One of the ways to help a down-at-the-heels nation help itself, and thereby (hopefully) relieve some of the pressures for emigration from that nation, is to tap into the (largely hidden) external resources of that nation — notably by enlisting help from the country’s own emigrant communities.
How do you use the resources of the one-time migrants to discourage future migration? Well, a little packaging is in order. The objective of the proposed activity would be described as nation-building, not as emigration-discouraging. It would be both.
In a recent post, I told of my short and grim stay in Haiti 30 years ago when I had a contract with one of the many post-Duvalier governments of that benighted nation, and was putting together a multi-part plan to use the assets of the Haitian diaspora to help the homeland.
Several of the ideas I had at the time can be used with nations that are sending us lots of illegal aliens (such as the Northern Triangle nations of El Salvador, Guatemala, and Honduras) as well as the Haiti of today. While none of them alone would make much of a difference, collectively they could help with the needed nation building.
One of the basic suggestions I made at the time was that citizens of Haiti who no longer live there should be allowed to vote from the U.S. (and other settlement nations). The idea we tried to sell to the government in Port-au-Prince was that this would encourage its emigrants to do things that would help the homeland; also, more specifically, it would require an up-to-date passport from Haiti, and thus some continuing flow of cash to its always broke government.
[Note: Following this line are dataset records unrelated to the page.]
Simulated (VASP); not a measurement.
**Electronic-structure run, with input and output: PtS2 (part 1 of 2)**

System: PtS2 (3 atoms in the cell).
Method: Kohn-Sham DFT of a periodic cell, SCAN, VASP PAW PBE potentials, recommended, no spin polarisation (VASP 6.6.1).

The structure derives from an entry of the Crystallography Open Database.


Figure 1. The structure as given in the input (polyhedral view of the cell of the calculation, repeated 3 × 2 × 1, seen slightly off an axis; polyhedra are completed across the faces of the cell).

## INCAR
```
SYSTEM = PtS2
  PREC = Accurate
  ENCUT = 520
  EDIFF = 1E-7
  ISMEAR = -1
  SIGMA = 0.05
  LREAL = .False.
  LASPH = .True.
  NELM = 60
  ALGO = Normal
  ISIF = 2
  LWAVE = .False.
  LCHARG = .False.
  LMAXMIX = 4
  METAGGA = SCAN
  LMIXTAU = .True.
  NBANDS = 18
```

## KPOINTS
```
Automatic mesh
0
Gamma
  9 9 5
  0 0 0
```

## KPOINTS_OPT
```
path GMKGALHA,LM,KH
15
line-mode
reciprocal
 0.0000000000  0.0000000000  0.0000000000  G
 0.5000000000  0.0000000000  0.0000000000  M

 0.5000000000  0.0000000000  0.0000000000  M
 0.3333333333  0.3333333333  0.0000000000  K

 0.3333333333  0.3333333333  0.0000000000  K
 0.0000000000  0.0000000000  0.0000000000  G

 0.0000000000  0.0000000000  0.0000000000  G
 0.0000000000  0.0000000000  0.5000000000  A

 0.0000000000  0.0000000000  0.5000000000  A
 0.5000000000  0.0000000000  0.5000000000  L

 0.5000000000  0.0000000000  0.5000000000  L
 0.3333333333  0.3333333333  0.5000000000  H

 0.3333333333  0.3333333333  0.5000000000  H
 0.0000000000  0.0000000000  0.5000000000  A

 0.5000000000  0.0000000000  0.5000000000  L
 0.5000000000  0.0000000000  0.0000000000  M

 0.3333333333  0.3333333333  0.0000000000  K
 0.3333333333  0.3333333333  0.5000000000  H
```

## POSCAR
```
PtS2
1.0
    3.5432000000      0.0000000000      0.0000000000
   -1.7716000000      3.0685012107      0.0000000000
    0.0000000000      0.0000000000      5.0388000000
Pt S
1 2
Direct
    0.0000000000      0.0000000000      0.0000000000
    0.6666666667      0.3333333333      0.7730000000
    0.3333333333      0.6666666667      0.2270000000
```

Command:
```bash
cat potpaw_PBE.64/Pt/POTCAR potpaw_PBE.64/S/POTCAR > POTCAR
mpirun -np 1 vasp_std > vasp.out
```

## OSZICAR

A by-product I had in mind, but did not mention (there’s a bit of benign duplicity here), is that overseas votes might help reform candidates win future Haitian elections.
Some of the other suggestions made at the time, or having occurred to me since, are these:
- Promoting reverse tourism;
- Encouraging, with one-time cash grants, settlement in Haiti of those one-time residents of Haiti with U.S. Social Security incomes;
- Creating emigre lobbying organizations to help the home country get more funds from Uncle Sam;
- Using emigrant money to start a home mortgage industry in Haiti; at the time houses were rarely sold for anything but total cash payments, a real burden on the real estate business; this may still be true;
- Creating a “Wall Street/Haiti mutual fund”; and
- Making sure that the mechanisms used by the diaspora to send remittances back to Haiti are efficient and not too costly.
Let me elaborate on three of these ideas.
Social Security Payments. A citizen of the U.S. can retire to just about any place in the world (except North Korea) and get his or her Social Security check sent to that citizen monthly. This is attractive to some older migrants on multiple grounds: The check will go further in a Third World nation than in the U.S., the language of the neighbors will be a familiar one, some members of the family may still live in the home country, etc. Meanwhile, the home country’s finances will be boosted by a steady flow of these checks.
Elderly Haitian Americans have, however, not used this option much, and our proposal is that Haiti should promote this practice to help build its own economy. The Social Security Administration’s Annual Statistical Supplement, 2020, Table 5j11, lists the distribution of such checks where more than 500 a month go to a nation and Haiti does not make the cut, but on the other side of the island of Hispaniola, the Dominican Republic has more than 7,500 resident beneficiaries, bringing that nation more than $77 million in benefits in 2019. If Haiti could generate one third of that amount, it would bring $25 million a year into that nation.
Some Haitian emigres in the U.S. might not have thought of that option, and it should be described to them. A one-time travel payment made by the Haitian government might cause more Haitian Social Security beneficiaries to make that move, and bring a steady income with them in future years.
The Wall Street/Haiti Mutual Fund. A more significant suggestion is that a mutual fund be created for members of the diaspora that would serve two purposes: It would enhance the income of the investors and would bring badly needed capital to the island nation. The fund would be 50 percent in U.S. stocks and perhaps bonds, perhaps an exchange-traded fund based on investments in a group of stocks, such as those in the Dow 30. This would provide some income on a steady basis. The other half of the fund would be invested in for-profit activities in Haiti, including home mortgages and export activities.
A Haitian-American businessman wanted my permission to set up such a fund when I was there 30 years ago; I told him that I had no control over the idea, and he was free to explore it without further permission from me or TransCentury, the consulting firm I was with at the time. I don’t know what, if anything, he did with the idea.
In retrospect I should have tried to sell the idea to the gifted and late Jack Bogle, founder of Vanguard, one of the biggest mutual funds in the world. We had had adjacent dorm rooms in college.
Remittances. One of the most efficient transfers of funds to the home country can be wired payments made by one-time residents to their families back home. They, collectively, manage to subsidize poor families in the homeland, and keep them there (though that is not part of the thinking of the emigres.)
At the time of my visit to Haiti there was a wire-transfer firm that was famous for its ability to locate and deliver remittances to people in the deepest of Port-au-Prince’s slums, or in the most remote, address-free parts of the countryside. The firm, whose name I have long since forgotten, used the informal exchange rates when accepting American dollars, but used the formal rates when delivering the Haitian gourde at the other end. The difference was substantial and always in favor of the middlemen, who made a killing.
Some of these ideas, though designed for the Haitian diaspora, could be used with the Central American diaspora as well.